Re: Change in Bombing Priorites 1941
Page 510 of 'Double Standards';
"In chapter 15 we saw that when the Foreign Office finally released its files relating to Hess's flight in 1992, Foreign Secretary Douglas Hurd kept one back on the grounds that it contained 'records which still pose a risk to national security', and we asked what risk a fifty-year-old file could possibly pose to modern Britain. Since the first edition, we have been informed by a senior Foreign Office source with access to this file what really lies behind Hurd's curious statement. The 'file' is in fact a box of several individual files, each of which contains a single sheet of paper stating that the contents have been transferred 'on permanent loan' to the Royal Archives in Windsor Castle.
Obviously we have not been able to verify this for ourselves, but if true it has enormous implications. Unlike government records, the release of material in the Royal Archives at Windsor is not covered by Public Records legislation, but can be made public only on the personal instructions of the Queen. What better way to keep compromising information out of the public domain, and to prevent any future government from releasing it?..........
Our informant also tells us that the documents missing from the Foreign Office files are kept in a special section of the Windsor Archives, together with other docments relating to the activities of the Royal Family during WWII, such as the letters retrieved from Germany by Anthony Blunt in 1945. These include letters written by the Dukes of Windsor and Kent .... to Hess, Goering and von Papen, and their replies, together with letters to the Dukes from Hitler, written on his gold-embossed notepaper - and even Christmas greetings from him!.
We have no way of verifying what our informant told us because the other source of information, the Foreign Office files, are also resolutely closed to the public. The very existence of such carefully cultivated black holes for compromising material is nothing less than a scandal in today's allegedly open and democratic society. Those in power who pour scorn on 'conspiracy theories' have a very simple means at their disposal for killing them off for good; open the files...."
Gradually the effects of Picknett's books (including 'Friendly Fire' and 'War of the Windsors') seem to be having a small but noticeable effect on the 'reputable' historians. A case in point is Sir Max Hastings' new book on Churchill being serialised in the Daily Mail. Yesterday he wrote this about Churchill-FDR relations;
"The key to understanding it is to strip aside the rhetoric of the two leaders and acknowledge that it rested, as relations between states always do, upon perceptions of national interest.
As for the individual personalities involved, there was some genuine sentiment on Churchill's side, but none on Roosevelt's.
The U.S. President had always viewed himself as the senior partner. He paid scant attention to British claims that for years before the U.S. joined the war Britain had played the nobler part, pouring forth blood and enduring bombardment in a lone struggle for freedom.
He paid only lip service to the collective gratitude owed by the democracies to Britain for single-handedly standing up to Hitler.

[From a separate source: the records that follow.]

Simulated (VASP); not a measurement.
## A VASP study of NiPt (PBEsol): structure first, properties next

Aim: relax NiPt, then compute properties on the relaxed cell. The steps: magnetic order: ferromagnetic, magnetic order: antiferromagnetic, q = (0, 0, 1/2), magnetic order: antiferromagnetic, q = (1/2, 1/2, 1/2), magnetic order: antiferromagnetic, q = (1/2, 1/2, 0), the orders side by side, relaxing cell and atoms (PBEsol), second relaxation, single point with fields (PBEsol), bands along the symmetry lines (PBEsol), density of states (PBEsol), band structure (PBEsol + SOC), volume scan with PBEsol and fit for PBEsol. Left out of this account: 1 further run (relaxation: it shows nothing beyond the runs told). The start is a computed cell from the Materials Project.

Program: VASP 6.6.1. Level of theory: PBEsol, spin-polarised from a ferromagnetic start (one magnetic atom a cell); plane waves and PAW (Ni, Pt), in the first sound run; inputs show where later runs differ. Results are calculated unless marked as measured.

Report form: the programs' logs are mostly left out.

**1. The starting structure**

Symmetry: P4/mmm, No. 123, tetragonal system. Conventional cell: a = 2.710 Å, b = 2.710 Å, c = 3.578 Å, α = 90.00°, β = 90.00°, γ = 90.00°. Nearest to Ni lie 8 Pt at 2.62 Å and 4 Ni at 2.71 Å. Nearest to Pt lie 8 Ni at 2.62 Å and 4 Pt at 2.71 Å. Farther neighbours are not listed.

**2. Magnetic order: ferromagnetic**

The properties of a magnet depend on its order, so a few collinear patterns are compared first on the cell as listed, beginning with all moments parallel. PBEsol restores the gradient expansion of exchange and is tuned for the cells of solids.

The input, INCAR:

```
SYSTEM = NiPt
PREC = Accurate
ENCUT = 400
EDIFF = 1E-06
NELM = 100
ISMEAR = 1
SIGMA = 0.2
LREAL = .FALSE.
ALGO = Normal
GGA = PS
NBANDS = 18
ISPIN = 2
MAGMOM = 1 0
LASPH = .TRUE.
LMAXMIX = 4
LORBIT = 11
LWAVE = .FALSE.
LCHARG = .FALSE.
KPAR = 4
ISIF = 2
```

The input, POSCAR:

Churchill liked to assert that, far from owing a huge cash debt to the U.S. when the war was over, Britain should be recognised as a creditor for its lone defence of freedom in 1940-41. This was never plausible.
Polls showed that most Americans - 70 per cent - were implacable in their belief that at the end of the war the British should repay the billions they had received from the U.S. in Lend-Lease supplies. They stuck to the notion that Britain was a wealthy nation. They failed to grasp the extent of her financial exhaustion.
In fact, Roosevelt felt scant sympathy for his transatlantic ally. He had visited Britain several times as a young man, but never revealed much liking for the country."